November 24th, 2004

Me 2014

Thanksgiving

THINGS YOU CAN GET AWAY WITH SAYING AT THANKSGIVING

1. Talk about a huge breast!
2. Tying the legs together keeps the inside moist.
3. It's Cool Whip time!
4. If I don't undo my pants, I'll burst!
5. Whew, that's one terrific spread!
6. I'm in the mood for a little dark meat.
7. Are you ready for seconds yet?
8. It's a little dry, do you still want to eat it?
9. Just wait your turn, you'll get some!
10. Don't play with your meat.
11. Just spread the legs open and stuff it in.
12. Do you think you'll be able to handle all these people at once?
13. I didn't expect everyone to come at once!
14. You still have a little bit on your chin.
15. How long will it take after you stick it in? .
16. You'll know it's ready when the red thing pops up.
17. Wow, I didn't think I could handle all of that!
18. That's the biggest one I've ever seen!
19. How long do I beat it before it's ready?

Me 2014

I feel like I just negotiated world peace.
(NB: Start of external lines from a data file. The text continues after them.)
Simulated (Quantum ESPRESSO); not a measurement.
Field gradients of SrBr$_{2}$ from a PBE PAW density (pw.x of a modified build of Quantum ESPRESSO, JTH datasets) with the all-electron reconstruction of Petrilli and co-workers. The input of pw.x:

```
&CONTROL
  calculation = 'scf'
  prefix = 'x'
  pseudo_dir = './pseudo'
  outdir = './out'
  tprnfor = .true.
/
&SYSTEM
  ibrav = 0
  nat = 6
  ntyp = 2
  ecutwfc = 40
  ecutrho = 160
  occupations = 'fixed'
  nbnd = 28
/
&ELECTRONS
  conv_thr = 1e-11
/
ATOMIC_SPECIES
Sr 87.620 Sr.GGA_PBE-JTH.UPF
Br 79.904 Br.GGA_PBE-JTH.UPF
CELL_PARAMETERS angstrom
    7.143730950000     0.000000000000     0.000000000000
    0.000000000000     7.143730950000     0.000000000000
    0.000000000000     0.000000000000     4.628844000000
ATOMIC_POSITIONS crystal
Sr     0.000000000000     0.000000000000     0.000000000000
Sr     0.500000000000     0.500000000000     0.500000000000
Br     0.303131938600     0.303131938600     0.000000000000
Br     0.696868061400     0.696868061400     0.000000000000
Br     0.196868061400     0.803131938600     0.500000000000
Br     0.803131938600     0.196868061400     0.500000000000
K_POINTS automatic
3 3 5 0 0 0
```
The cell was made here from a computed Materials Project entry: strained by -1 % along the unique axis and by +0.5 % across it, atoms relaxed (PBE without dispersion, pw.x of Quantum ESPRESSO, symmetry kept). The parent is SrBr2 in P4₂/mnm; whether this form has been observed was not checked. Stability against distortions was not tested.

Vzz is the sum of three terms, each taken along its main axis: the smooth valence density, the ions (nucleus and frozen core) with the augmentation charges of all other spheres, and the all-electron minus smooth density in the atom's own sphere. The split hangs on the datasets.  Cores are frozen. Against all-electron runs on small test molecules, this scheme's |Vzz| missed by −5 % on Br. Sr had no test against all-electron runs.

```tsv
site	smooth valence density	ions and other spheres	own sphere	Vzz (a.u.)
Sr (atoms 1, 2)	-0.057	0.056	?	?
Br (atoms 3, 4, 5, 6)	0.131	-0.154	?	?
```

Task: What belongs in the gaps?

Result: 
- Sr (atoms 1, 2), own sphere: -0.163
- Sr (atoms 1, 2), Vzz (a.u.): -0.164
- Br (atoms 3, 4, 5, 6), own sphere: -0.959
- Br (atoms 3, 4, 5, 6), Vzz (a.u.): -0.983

Every year since John and I met we have juggled Holidays.  His family lives about an hour away.  We would usually hit both families and just choose one to have dinner with.  This year, John's parents are going to go to Oregon to see his sister for Christmas.  He really wanted to eat dinner with his family.  I thought a simple solution would be to have my families Thanksgiving on Friday.   Well negotiations took three days but finally at 5pm yesterday an agreement was made and we will be having Thanksgiving at my sisters house on Friday. 

Yeah, no running.  That's what holidays are for so you can sit around and eat till your little hearts content.  Oh crap a whole day with my family I need to go score some pot.